A Palestinian boy takes notes on his notebook at a school in the Nuseirat refugee camp, in the central Gaza Strip, on Oct. 26, 2025, after a United States-brokered ceasefire came into effect earlier in the month. With Gaza's education system shattered by two years of gruelling war, UNICEF's regional director said on Oct. 23 that he feared for a “lost generation“ of children wandering ruined streets with nothing to do. (AFP/Eyad Baba)
he United Nations agency for Palestinian refugees (UNRWA) announced this week that following the start of the ceasefire Gaza, it was reopening some schools in the territory, with children gradually returning to classes.
UNRWA chief Philippe Lazzarini said on X Tuesday that more than 25,000 schoolchildren had already joined the agency's "temporary learning spaces", while some 300,000 would follow online classes.

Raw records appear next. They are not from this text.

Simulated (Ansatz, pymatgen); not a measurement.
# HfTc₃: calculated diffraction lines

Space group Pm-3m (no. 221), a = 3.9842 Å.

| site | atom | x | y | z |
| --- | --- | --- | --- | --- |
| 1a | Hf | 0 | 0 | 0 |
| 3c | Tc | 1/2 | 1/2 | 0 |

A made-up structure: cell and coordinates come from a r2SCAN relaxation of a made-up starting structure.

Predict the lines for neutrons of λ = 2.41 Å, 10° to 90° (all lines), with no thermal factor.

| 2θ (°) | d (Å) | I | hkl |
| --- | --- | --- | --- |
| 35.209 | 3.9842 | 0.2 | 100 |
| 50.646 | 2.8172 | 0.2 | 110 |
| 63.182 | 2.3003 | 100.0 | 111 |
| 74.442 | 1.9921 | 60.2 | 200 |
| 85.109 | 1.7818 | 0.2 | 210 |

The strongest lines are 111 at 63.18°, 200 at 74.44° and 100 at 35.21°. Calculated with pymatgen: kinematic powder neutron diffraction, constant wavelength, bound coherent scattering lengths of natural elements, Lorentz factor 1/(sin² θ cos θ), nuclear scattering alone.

At Al Hassaina school in western Nuseirat in the central Gaza Strip on Saturday, classes had just resumed despite the shortage of available classrooms. Warda Radwan, an 11-year-old student, said she was looking forward to returning to her learning routine.
"I am in sixth grade now, but I lost two years of schooling because of displacement and the war," she told AFP.
During the two-year war between Israel and Hamas, Al Hassaina, like many other UNRWA facilities throughout the territory, became a shelter for dozens of displaced families. Their presence was still visible in the lines of laundry strung across the building's three floors.
Radwan explained that classes "are restarting classes slowly" as the school is emptied of the families living there.
Then, she said, she and her classmates "can continue learning like we did before".
In the school's courtyard on Saturday, young girls lined up for the morning assembly, performing stretching exercises under their teachers' supervision and chanting: "Long live Palestine!"
As classes began, about 50 girls crammed into a single classroom, sitting on the floor with no desks or chairs. They responded enthusiastically to the teacher's questions and eagerly copied the lesson from the blackboard into their notebooks, happy to be back in school after two years.
Another classroom hosted a similar number of older girls in their teens. The conditions were identical: All sitting on the floor with notebooks resting on their laps.
Jenin Abu Jarad, a relative of one of the students, said she was thankful to see the children back in classes.
"Since Oct. 7, there hasn't been any school for our children," she said.
"During this time, all they could do was fetch water, get food, or play in the streets. But thankfully, about a week to ten days ago, schools began reopening gradually," she added.